Little onions boiled in champagne were served with it, 
along with a lettuce-and-vinaigrette salad, 
and there was fresh fruit for dessert. 
Let a man from an old Creole family 
arrange a dinner for you and, of course, black, black coffee 
could be the only proper ending to the meal. 
That and deep, slow breathing.

Peter S. Freibleman


American Cooking: Creole and Acadian (1971)
With Thanksgiving nearly on us and Christmas fast on its heels, we well and truly have entered turducken season. Though it sounds like a Dr. Seuss creation, the dish — as most Americans now know — is not a single creature, but an amalgam of three: a chicken, a duck, and a turkey, each one boned out, stuffed into the next, and roasted. Its boosters have included New Orleans chef Paul Prudhomme, writer Calvin Trillin, and football commentator John Madden. Many assume that is a Cajun dish. They’re only partially correct.

Entrenched though its South Louisiana pedigree may be, the turducken has roots that stretch far into antiquity when animals stuffed inside other animals graced the tables of the wealthy. Among the cognoscenti, Hebert's Specialty Meats of Maurice, Louisiana is widely regarded as having introduced commercially produced turducken in the 1980’s. They sell thousands of the things to this day (see below for a link).
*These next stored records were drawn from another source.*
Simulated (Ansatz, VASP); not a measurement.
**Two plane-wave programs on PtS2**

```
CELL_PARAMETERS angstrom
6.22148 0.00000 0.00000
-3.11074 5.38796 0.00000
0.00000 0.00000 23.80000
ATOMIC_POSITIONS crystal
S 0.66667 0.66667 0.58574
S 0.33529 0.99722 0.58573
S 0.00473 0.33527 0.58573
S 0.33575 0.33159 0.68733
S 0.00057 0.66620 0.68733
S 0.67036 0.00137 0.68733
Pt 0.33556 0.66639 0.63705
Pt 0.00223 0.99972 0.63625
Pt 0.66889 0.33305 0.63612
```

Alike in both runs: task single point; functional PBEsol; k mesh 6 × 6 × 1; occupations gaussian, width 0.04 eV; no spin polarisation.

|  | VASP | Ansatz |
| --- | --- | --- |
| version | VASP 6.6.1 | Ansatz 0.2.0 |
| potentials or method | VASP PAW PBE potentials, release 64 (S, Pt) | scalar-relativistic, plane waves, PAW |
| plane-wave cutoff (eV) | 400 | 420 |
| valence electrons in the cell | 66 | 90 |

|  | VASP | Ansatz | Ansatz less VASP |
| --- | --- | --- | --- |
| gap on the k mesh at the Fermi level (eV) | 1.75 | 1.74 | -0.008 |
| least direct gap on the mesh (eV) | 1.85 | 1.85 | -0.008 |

But before Hebert’s, there was Jimmy Plauche and his “special dinner” of nine birds, each nestled into the next larger one until one turkey encased them all. Each bird was cooked separately and the whole then poached in stock from all nine. Plauche lived not in Cajun-dominated Acadiana, but in New Orleans where he ran the popular restaurant Corrine Dunbar’s from 1956-88. Peter S. Freibleman describes just such a off-site special dinner in his 1971 Time-Life book, American Cooking: Creole and Acadian:
Now and then the owner of Corinne Dunbar's will work up a special dinner for a few friends, served not at the restaurant but in a private room at a hotel in the French Quarter where he can collar some chef to do his bidding for the two or three days it takes to prepare the meal. On one such memorable occasion, Jimmy Plauche…had heard somewhere that you can stuff a bird into a bird into a bird just as long as you can find a bird big enough to contain the last one. He found nine birds around town, and tried it. The dish he served consisted of a snipe that was stuffed into a dove that was inserted into a quail that was placed in a squab that was put into a Cornish game hen that was tucked into a pheasant that was squeezed into a chicken that was pushed into a duck that was stuffed into a turkey. All the birds had been boned, and each had been boiled separately with seasoning to make a stock. A stuffing of wild cherries and almonds was placed around each bird to make it fit snugly into the next. The final nine-bird result was poached in all the combined stocks. When the chef carved it, the partakers felt as if they were eating a single legendary bird, a sort of poached phoenix. 
Assembling a modern turducken is something I can manage at home. This thing, though? If I could find the man or woman willing to take on the task, I'd gladly leave it in those capable hands.

Goes well with:

  • Want a more modern, streamlined turducken? Many places will ship one to your door, but Hebert's (pronounced "A bears") has been making them since 1985. Check out their online store at www.hebertsmeats.com.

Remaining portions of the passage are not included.